To say that not everyone will be taken with Swedish filmmaker Isabella Eklöf’s feature is an understatement: the film is a deliberate provocation, executed with almost surgical precision. Premiering at Sundance in January, 2018, and since playing festivals around Europe, South America, Asia and Australia, the film’s status as an international co-production is mirrored in the deliberate border-crossings so central to its story about a young Scandinavian woman on vacation in Turkey. She is there as a guest of her lover, a brutal drug dealer and crime boss, and finds herself befriending another man who is holidaying in the same area with disastrous consequences. Continue reading…
The young woman is Sascha, played by Victoria Carmen Sonne, and the two men – Michael and Thomas – are Lai Yde and Thijs Römer. From the very outset of the film, the world that Sascha lives in is one unambiguously dominated by male violence, but the film’s core site of interest is how Sascha seems to almost have brainwashed herself into believing this is just part of life – business as usual.
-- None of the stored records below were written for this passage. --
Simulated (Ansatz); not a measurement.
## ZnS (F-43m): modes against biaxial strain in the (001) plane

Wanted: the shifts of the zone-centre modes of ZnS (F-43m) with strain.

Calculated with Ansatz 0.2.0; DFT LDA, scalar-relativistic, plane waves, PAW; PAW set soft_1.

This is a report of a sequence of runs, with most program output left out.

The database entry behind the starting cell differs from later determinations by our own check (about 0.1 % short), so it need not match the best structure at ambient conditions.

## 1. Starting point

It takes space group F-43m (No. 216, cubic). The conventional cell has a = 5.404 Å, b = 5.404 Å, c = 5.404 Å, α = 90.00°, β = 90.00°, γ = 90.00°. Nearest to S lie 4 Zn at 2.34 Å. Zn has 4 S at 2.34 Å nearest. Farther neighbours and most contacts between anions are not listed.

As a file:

This is a difficult but hugely important story in a #MeToo context where the aggression and abuse women learn to tolerate and convince themselves is ‘normal’ is here revealed in a tragic story of a young woman’s total submission to a system where she cannot win. The film’s painstaking dedication to a glossy fashion magazine aesthetic underscores this stylistically: it’s all about the surfaces, it’s all about looking happy and successful. Forget about the grim, horrid reality that lies underneath.
Within the unfolding parade of atrocities Sascha seems to almost casually accept as part of her normal life lies a supremely distressing rape scene. Male critics in particular have largely gone the easy option here in their comparison to Gaspar Noe’s Irreversible, but aside from the single take and the temporal duration of the sequence, this is an unhelpful point of reference. Partially this is because Eklöf deliberately strips back the stylization of this sequence: there’s no foreboding soundtrack, there’s no amplification of the color contrast, there’s no computer-generated penis. In fact, the scene is in a practical way formally not marked as being any different tonally from the moments surrounding it. Rather, the long, horrendous and undeniably shocking assault plays out in an important continuum; it’s just part of Sascha’s everyday life. Distressing in itself, the way that Eklöf cleverly implies that this is not a one-off and is probably something that Sascha has endured many times before is what makes this harrowing scene even more unendurable.
There is, of course, a pressure point, a moment of release, but where that is and the ethical complications of it are at the heart of what makes this film so significant in terms of the usual moral binaries applied to men in films about the abuse of women, and contains the film’s ultimate twist. Without revealing that, it is enough to say that Holiday will not please everyone: it is not a pleasing film, and nor does it intend to be. It is a difficult, confrontation movie that offers no easy solutions. Underneath the sunshine, blue skies and neon-coloured bikinis, Holiday reveals the dark, murky reality of what so many women must contend with just to survive day to day.